Autumn Fun To-Do List:

  1. Go apple picking! That also entails the subsequent Apple related cooking and baking. This year I hope to make a lot of apple butter and apple sauce, and have someone show me (again) how to can it safely so I can enjoy those treats year round.
  2. A corn maze would be fun. I know there is a huge maze in Sterling, Massachusetts. I also did a really fun one in Lee, New Hampshire many years ago. There is a small one at Washburn’s Windy Hill Orchard in Greenville, New Hampshire that is also a lot of fun. I’m not sure why wandering around lost for an hour in a field is so enjoyable, but alas it is. Especially at night when it is creepy.
  3. Enjoy a pumpkin spice latte. Preferably on a rainy day so I can take a walk after, admiring the colors while wearing wellies and using an umbrella. Yes I know this is rather specific, and with the current weather trend we may never get rain again. However, now that it is on the list, it is more likely to happen. That is just how it goes with to-do lists. Even if the rain doesn’t come (which I sincerely hope it does and not just for reason of providing an atmospheric setting to enjoy a fall beverage), I will still get the pumpkin latte. One cannot resist the fall flavors.
  4. Go to a fair or festival. At least one. I’m very bummed to be missing the Common Ground Fair in Maine this weekend (for the third year in a row! something always comes up!) but I am hoping to get to the Vermont Sheep and Wool Festival. You can be sure I will post about it if I get there.
  5. Take a hike, or maybe a few hikes. The crisp fall air is perfect for a hike, and the foliage just adds to the already stunning views. I especially would like to climb Mount Monadnock. My one and only hiking experience with this beloved mountain was not a positive one. I was separated from my group and spent an hour wandering down, not sure if I was on a trail or not, fearing I was lost for good, envisioning headlines declaring my death by bear attack or exposure. Yes, yes, I survived, and perhaps I am being a tad dramatic. Anyways, I would like to give the mountain another go.
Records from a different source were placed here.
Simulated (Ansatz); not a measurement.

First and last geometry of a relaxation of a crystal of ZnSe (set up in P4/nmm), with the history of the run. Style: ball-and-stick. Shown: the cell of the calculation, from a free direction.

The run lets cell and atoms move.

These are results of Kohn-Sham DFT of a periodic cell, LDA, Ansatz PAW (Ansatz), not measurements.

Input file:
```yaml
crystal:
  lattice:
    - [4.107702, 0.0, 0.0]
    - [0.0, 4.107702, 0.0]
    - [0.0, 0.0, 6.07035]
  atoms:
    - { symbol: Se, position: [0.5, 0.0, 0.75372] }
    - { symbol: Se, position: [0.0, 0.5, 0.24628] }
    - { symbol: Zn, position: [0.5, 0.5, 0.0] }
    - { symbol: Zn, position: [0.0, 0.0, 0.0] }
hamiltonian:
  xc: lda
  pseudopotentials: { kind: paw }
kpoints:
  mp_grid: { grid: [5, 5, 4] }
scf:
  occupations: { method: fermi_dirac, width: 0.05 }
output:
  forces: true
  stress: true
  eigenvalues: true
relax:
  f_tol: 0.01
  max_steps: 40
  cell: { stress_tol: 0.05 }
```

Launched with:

  6. Plant bulbs. It never fails that the fall goes by, winter passes, and the spring flowers start emerging. And there I am kicking myself again that I forgot to plant bulbs in the fall. That’s not going to happen again! This spring, I will have daffodils and tulips coming up, I assure you. I also must remember to plant garlic, lots of it! I want braids and braids of it come spring time.

So, there you have it. This is what I hope to be doing in my time off this autumn. What is on your autumn fun to-do list?